NEW Australian legal giant Allens Arthur Robinson plans to double its Perth office within three years as the AAR merger partners focus on the potential of WA for strategic growth.
NEW Australian legal giant Allens Arthur Robinson plans to double its Perth office within three years as the AAR merger partners focus on the potential of WA for strategic growth.
AAR is the formalisation of a long defacto marriage of two of Australia’s largest law firms, Arthur Robinson & Hedderwicks and Allen, Allen & Hemsley.
The new merged firm will have 11 offices, in six countries, and comprise a work force in excess of 1600 staff. In Perth, the firm has grown to six partners and 60 professional staff in four years, but has big expansion plans.
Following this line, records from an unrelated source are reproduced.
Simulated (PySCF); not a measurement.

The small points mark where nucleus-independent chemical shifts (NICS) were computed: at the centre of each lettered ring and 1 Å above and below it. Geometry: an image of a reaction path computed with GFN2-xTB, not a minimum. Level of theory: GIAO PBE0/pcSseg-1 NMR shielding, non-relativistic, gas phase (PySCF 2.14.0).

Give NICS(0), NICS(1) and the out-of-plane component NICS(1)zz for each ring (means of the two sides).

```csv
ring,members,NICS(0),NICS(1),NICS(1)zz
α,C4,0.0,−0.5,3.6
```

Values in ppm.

The AAR merger partners claim growing demand for an integrated service, from a law firm that can work alongside clients internationally rather than
just nationally is behind the decision to amalgamate.
AAR managing partner Tom Poulton said the merger was simply following changes in other parts of the business community
“Where once an Australian company wanted to do business in Sydney or Melbourne, now they’re just as likely to want to do it in Singapore or Shanghai,” Mr Poulton said.
AAR has 35 lawyers and partners permanently posted offshore. However, Australian-based lawyers regularly fly in to assist them with transactions.
The Perth office of Arthur Robinson & Hedderwicks was established in 1997, following a split with Perth firm, Parker & Parker.
After several years of working within the Australian Legal Group, Parker & Parker decided to leave and join one of AAR’s main competitors, the national firm Freehills.
AAR Perth managing partner Nic Tole said that Perth was considered a key plank of growth across the AAR Group.
“The west coast office will leverage off the combined AAR client base and play a vital role in key national practice groups,” Mr Tole said
Arthur Robinson & Hedderwicks has a focus at the senior end of the commercial, energy/resources and infrastructure sectors.
“On current trends and with the impetus of the AAR merger, we anticipate that it will double in size in Perth, in the next three years, he said.”
Mr Tole is unfazed by the inevitable problem of client conflicts, the unwanted by-product of any merger.
“We have had a conflicts committee working on these sorts of issues for more than 12 months. We do not believe we have to choose one client over the other. We do not expect to lose any clients in this merger,” he said.